WINDFALL (2022)
A billionaire and his wife are held prisoner by a stranger at their remote weekend retreat.
A billionaire and his wife are held prisoner by a stranger at their remote weekend retreat.
The home invasion genre may feel like a modern one, trading on the nervousness of the middle classes in societies increasingly paranoid about risk in general, however far-fetched it might be. In reality, however, films like Lady in a Cage (1964) and Straw Dogs (1971) long predate the likes of Panic Room (2002) and Us (2019). And there are earlier examples too, so it’s appropriate that Charlie McDowell’s new film Windfall is both quite old-fashioned and contemporary.
The retro one-sheet poster, the equally vintage typographic style of the opening titles, the stagey setup confining a small cast to a single location, the pervading memory of Alfred Hitchcock, even the way that the first nine-minutes are effectively a silent movie (there’s a little dialogue, but it’s unimportant)… all these things give Windfall the air of a movie made decades ago.
That said, its most compelling character is a tech CEO, a modern surveillance system provides the plot’s biggest turning point, and the resentments felt toward one another by each of the three main cast members are modern ones. The CEO (Jesse Plemons) despises snowflakes, his wife (the director’s own wife, Lily Collins) is secretly putting her career before marriage, and the intruder in their weekend home (Jason Segel) may well be one of those workers whom the CEO’s company has robbed of a job.
Certainly the CEO assumes he is, though that may be because this extraordinarily loathsome billionaire (one of Plemons’s finest creations, if not the subtlest) seems incapable of conceiving that some things might not be about him and his business.
None of the characters are given names, though Segal’s is credited as ‘Nobody’, in presumably an ironic reference to the CEO’s perception of him but also to given him an everyman quality. Certainly, when we first see Nobody lounging around at the deserted house—the setting unspecified, perhaps California or Nevada, given the mountains in the background and the location filming in Ojai—it’s clear he doesn’t belong there, and not just because he’s rootling around for money and valuables. There’s a swagger to his behaviour, and the first time he seems genuinely happy and triumphant is when he hurls a glass to smash it, but there’s also uncertainty in the way he moves and looks around.
It’s not long before the CEO and his wife unexpectedly turn up, Plemons instantly and effectively limning his character by complaining about preparations his personal assistant failed to make and instructing his wife how to behave in a way that’s domineering and pedantic even while it’s cloaked in affability. No surprise, then, that we identify more with Nobody, at least for the earlier parts of the movie: you’ll almost cheer him on, for example, in the scene where the CEO lectures the intruder about gun safety and Nobody quietly deflates the CEO.

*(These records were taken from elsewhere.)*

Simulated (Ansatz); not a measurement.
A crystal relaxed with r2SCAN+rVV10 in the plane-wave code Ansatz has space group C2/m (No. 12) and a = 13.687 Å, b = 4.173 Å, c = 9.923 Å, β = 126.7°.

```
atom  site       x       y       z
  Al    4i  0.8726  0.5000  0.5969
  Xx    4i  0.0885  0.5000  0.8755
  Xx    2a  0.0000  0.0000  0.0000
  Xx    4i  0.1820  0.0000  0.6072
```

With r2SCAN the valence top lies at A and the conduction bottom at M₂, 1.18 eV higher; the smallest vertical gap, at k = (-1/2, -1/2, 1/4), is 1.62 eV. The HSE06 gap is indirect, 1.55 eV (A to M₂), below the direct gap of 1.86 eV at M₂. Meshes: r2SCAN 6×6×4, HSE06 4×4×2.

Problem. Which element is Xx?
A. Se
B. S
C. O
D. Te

As the film progresses, however, our affinities shift a bit: not so much away from Nobody, and definitely not towards the CEO (who gets even less rather than more attractive), but toward the wife—who gradually emerges as a fuller and more significant character, especially as tensions in her marriage become apparent—and also toward a fourth individual who appears unexpectedly. In short, we’re rooting for everyone except the CEO, the obvious bad guy in a film that lacks an obvious hero or heroine.
And this is where Windfall manages to be both interesting and unsatisfying. The intriguing aspect begins with the fact that the CEO is, at least on a legal level, an innocent man for the duration of the film while two others both commit fairly serious crimes. However, although one might for a long time think Windfall is suggesting the CEO’s sheer dislikability and his condescending, controlling nature justify our sympathies with the others, at the end it may emerge that another of the central trio is even worse than him. So are we being encouraged to judge a book by its cover, or advised not to do so?
Unfortunately, the meaning of the final scene remains ambiguous (has a good person been pushed too far, or a bad person shown their true self?), and the effect is inconclusive rather than tantalising. Certainly it keeps you thinking about the movie, but this ending has the distinct feeling of being tacked on to a situation that nobody in the writing team knew quite how to resolve. Similarly, Nobody’s motives—the other central question of Windfall—are never really explored.
Despite that, for nearly all of its runtime, Windfall is an absorbing film, benefiting from sometimes surprising writing, a tight adherence to physical confines, and above all Plemons’s performance.
The CEO is a monster, aggrieved and arrogant (“everyone’s an idiot to you”, says Nobody). Physically he verges on the hideous, a giant baby crossed with Orson Welles, and even his stubble is somehow repulsive (contrasted with the honest-working-man beard of Nobody). It doesn’t matter in dramatic terms whether the CEO’s fortune truly has been made at the expense of ordinary people’s jobs, as Nobody argues, because Plemons—rapidly emerging as one of the best actors of his generation—gives him such a magnificent unpleasantness.
Collins and Segel are low-key by comparison, though that’s no bad thing and they don’t fail to convince. Omar Leyva as the fourth character shines in a smaller role, and a strong part is also played by the musical score from Danny Bensi and Saunder Jurriaans—which, while often tense, can just as often be whimsical, and it springs constant surprises with the instrumentation and rhythm.
Windfall hints at some ideas of our time that few movies have explored, like the star status of tech moguls (“deep down, I really wanted you to be good”, Nobody tells the CEO). Mostly, though, McDowell and his team appear content to put commentary in second place and focus instead on telling a tightly-plotted, efficiently-filmed, well-written story.
In this Windfall clearly benefits from committed filmmaking, as actor Segel contributed to the screenplay and many of the key personnel (Segel, Plemons, screenwriter Justin Lader, the composers) are reuniting with Charlie McDowell after collaborating on his movie The Discovery (2017)
There’s nothing about most of it that doesn’t work, and much about it (from the photography to the performances) works very well. So it’s a pity about the ending, the one place where Windfall does overtly seem to aspire to delivering a lesson or a revelation, but only delivers a kind of bafflement.
USA | 2022 | 92 MINUTES | 2.39:1 | COLOUR | ENGLISH
director: Charlie McDowell.
writers: Charlie McDowell, Jason Segel, Justin Lader & Andrew Kevin Walker.
starring: Jason Segel, Lily Collins, Jesse Plemons & Omar Leyva.